Spike Lee, Artistic Director of the Graduate Film Program at the NYU Tisch School of the Arts and renowned director, producer, actor, and teacher, was presented with the prestigious Dorothy and Lillian Gish Prize at a private ceremony on October 30 at The Museum of Modern Art.
Established in 1994 through the will of the legendary film and stage actress Lillian Gish, the Dorothy and Lillian Gish Prize is widely regarded as one of the most prestigious honors given to artists in the United States and bears one of the largest cash awards, currently valued at approximately $300,000. Over the past two decades, the Gish Prize Trust has honored Lillian Gish's achievements as the First Lady of American Cinema by recognizing outstanding artists who have pushed the boundaries of their art forms, contributed to social change and paved the way for the next generation. Spike Lee joins a roster of past honorees that includes Frank Gehry, Bob Dylan, Arthur Miller, Shirin Neshat, Ornette Coleman, Trisha Brown, and NYU professor and actor Anna Deavere Smith, who was the Gish Prize’s 19th honoree.
"Would you believe, two of the most important films that impacted me while I was studying at NYU starred Miss Lillian Gish - D.W. Griffith's The Birth of a Nation and Charles Laughton's The Night of the Hunter,” said Lee. “Isn't it funny (sometimes) how life works? And how ironic life can be? God can be a trickster. Peace and love to the Gish Sisters, the Gish Prize Trust, and the Philanthropy Centre at JP Morgan Private Bank."

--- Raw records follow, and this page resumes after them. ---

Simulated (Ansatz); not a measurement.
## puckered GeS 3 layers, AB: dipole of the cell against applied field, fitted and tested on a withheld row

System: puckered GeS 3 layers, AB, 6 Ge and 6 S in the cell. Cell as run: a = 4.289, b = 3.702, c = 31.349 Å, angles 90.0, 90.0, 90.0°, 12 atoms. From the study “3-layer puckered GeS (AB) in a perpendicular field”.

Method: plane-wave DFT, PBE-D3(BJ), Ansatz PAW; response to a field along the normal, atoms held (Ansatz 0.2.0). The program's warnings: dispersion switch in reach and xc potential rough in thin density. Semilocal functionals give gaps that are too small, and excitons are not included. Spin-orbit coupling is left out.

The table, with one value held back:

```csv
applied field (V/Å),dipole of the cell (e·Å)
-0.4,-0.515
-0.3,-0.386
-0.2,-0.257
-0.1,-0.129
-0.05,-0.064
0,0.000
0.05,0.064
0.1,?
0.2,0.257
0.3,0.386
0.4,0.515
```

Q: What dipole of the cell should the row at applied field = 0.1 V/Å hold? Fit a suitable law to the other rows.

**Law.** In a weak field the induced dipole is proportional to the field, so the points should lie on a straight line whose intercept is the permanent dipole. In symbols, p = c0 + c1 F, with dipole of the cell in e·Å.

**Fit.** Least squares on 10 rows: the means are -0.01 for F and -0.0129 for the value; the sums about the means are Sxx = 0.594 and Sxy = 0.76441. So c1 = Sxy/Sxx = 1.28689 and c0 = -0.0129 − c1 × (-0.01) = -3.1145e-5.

Spike Lee helped define America's new independent cinema with his first full-length feature, She's Gotta Have It (1986). In 1989, with Do the Right Thing, he became the first African American to move decisively into the front rank of the film industry, while breaking new ground in his portrayal of the black community and creating a work that has since become a lasting testament to its time and place. Over a career that now spans three decades, he has gone on to make more than thirty films in every genre, including intimate family dramas, crime thrillers, historical epics, satires, musicals, and documentaries, and has introduced actors such as Samuel L. Jackson, Queen Latifah, and Halle Berry to the screen. He also has devoted more than 15 years to teaching and mentoring students at New York University's Tisch School of the Arts, where he has endowed the Spike Lee Film Production Fund, which to date has provided completion funds to more than forty students for their thesis films.
“Having known Spike for more than 20 years, I can’t think of anybody who is a more appropriate representation of the spirit of the Gish award,” said Dr. Mary Schmidt Campbell, Dean of the Tisch School of the Arts. “Through his work, through his example, through the communities he’s created and the students he has mentored and supported, Spike has helped give a voice to a whole generation of artists. As a result, Spike’s positive and profound influence on the arts has been exponential.”
The Gish Prize selection committee chose Spike Lee from among a group of 30 distinguished finalists in all fields of the arts, who had been nominated by members of the arts community. The selection committee for 2013 was committee chair Darren Walker, President of the Ford Foundation; Fairfax Dorn, Executive Director of Ballroom Marfa; David Henry Hwang, playwright; Rajendra Roy, The Celeste Bartos Chief Curator of Film at The Museum of Modern Art; and Rebecca Robertson, President and Executive Producer of the Park Avenue Armory.
"Because this is the 20th year of the Prize, the selection committee felt a particular commitment to affirming the legacy of Lillian Gish as both a great artist and in her later years a stalwart for a more just and inclusive society,” said Darren Walker. “We honor Spike Lee for his brilliance and unwavering courage in using film to challenge conventional thinking, and for the passion for justice that he feels deep in his soul."